Well this has certainly been an adventure. The process alone takes time, and is both rewarding and heartbreaking. When I cut into this block and saw the flaws that existed, I figured this attempt was lost, my first shot, a bust. But low and behold, with some time, patience and a little creativity I finished with something that I did not see immediately.
I had a vision for this pipe, however; mother nature threw a curve ball at me. The creative process should be called the “compromise” process, because what you see in that simple block of wood, what you envision may not always be what you get. It’s no different than going on a hike in the woods and finding the path blocked by a fallen tree. You may want to go down that path, there may be something there that you wanted to see, but you never know, if you take the other path, you may find something more beautiful than you ever imagined.
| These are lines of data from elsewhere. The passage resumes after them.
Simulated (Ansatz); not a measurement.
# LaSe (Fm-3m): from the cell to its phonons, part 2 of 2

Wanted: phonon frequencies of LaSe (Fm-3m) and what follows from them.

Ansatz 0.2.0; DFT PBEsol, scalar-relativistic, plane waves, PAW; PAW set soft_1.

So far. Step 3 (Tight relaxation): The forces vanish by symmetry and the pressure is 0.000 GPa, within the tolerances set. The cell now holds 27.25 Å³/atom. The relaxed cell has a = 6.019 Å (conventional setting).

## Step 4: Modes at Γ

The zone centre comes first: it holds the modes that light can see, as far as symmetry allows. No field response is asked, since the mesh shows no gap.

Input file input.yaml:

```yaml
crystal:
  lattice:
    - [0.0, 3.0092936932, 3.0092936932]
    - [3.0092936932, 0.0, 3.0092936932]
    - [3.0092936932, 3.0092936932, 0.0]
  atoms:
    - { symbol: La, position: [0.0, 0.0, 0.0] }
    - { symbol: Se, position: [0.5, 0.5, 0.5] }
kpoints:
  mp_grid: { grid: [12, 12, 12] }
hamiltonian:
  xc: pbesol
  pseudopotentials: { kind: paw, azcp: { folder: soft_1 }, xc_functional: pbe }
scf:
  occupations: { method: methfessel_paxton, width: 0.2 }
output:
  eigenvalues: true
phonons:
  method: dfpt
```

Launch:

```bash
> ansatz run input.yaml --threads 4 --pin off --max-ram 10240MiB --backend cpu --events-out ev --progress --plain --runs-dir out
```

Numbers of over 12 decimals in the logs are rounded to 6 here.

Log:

The remainder of this pipe was a 2 part process which I will compress into this article. After the previous work, what was left was some important details. The drilling of the mortise, airway and chamber were last weeks project. With some patience and instruction from Brian at the shop, I got a well drilled airway, a bit off center, but smack dab at the bottom of the chamber.
One of the major flaws on the side of the bowl goes through to the chamber, its not large, but there none the less. I realized this was going to require one of two actions; never smoking the pipe which is ludicrous, or some sort of bowl coating to protect the spot. My guess is that with some care and patience a decent cake can be built that will protect the spot. I am a slow steady puffer to begin with so I don’t often warm up a bowl when I’m smoking it. So, with this part of the process done it was time for some fine sanding and some creative work to start.
I spent a week with this piece, looking at it, drawing on it, walking away from it, trying to ignore it and then coming back to it. Many different ideas came and went. The original plan was some sort of rusticated wax drip, but after some conversation with others and deliberation, it seemed unnatural. The final product was decided as I sat down with the dremel. Up to that point I had NO idea what I was going to do to incorporate these flaws and still find some natural look and feel to this piece. A major factor in my decision was due in part to the final sanding.
Hand sanding is really a necessary part of a pipe that I think many dont realize, and I don’t just mean a quick run a little paper over the the piece and move on. The hand sanding was probably the second most time consuming process. To me this is a major point of seperation between machined pipes and handmades. Several grits and carefully sanding the whole piece helped pop out the grain, which surprisingly was a halfway decent flame grain. I followed the grain with my rustication to give it the look of natural fissures in the briar. So, away I went with the dremel and what I came out with was in my opinion a natural rustic pipe that even with its flaws is gorgeous. It was fitted with a vulcanite stem, which was a challenge because of my slightly off center drilling. The rustication was stained with a dark brown, buffed clean and then a medium brown stain was applied to the entire pipe followed by a light brown. The result was a rich warm color that shows off what grain the pipe does have. Caranuba wax was applied then the pipe placed under a warm light to allow the wax to heat and absorb a bit into the wood, then the pipe was buffed a final time to bring out a glassy shine.
I am very proud of this pipe. There was a lot of time and energy devoted to the process both physical and creative. If there is anything that I learned from this it is that I love it. This is my first but will not be my last. My desire to continue learning and be able to create smokable works of art is strong and will continue no doubt for as long as I draw breath or at least draw smoke from a pipe. I would tell anyone who had an interest in trying their hand at creating a pipe to go for it and do it with gusto. There is no more rewarding feeling, and it far surpasses the acquisition of any pipe out there. If you know the emotional effects of PAD multiply that by 100 and that is the feeling you get when you are working on a piece. To see your vision become a reality is nothing short of amazing. I have had the good fortune of learning from a very talented carver, and that is a priceless commodity in my journey, however; even the best learn through trial and error. So, pull your stool up, relax and get started on a journey that may just be a beginning with more to come.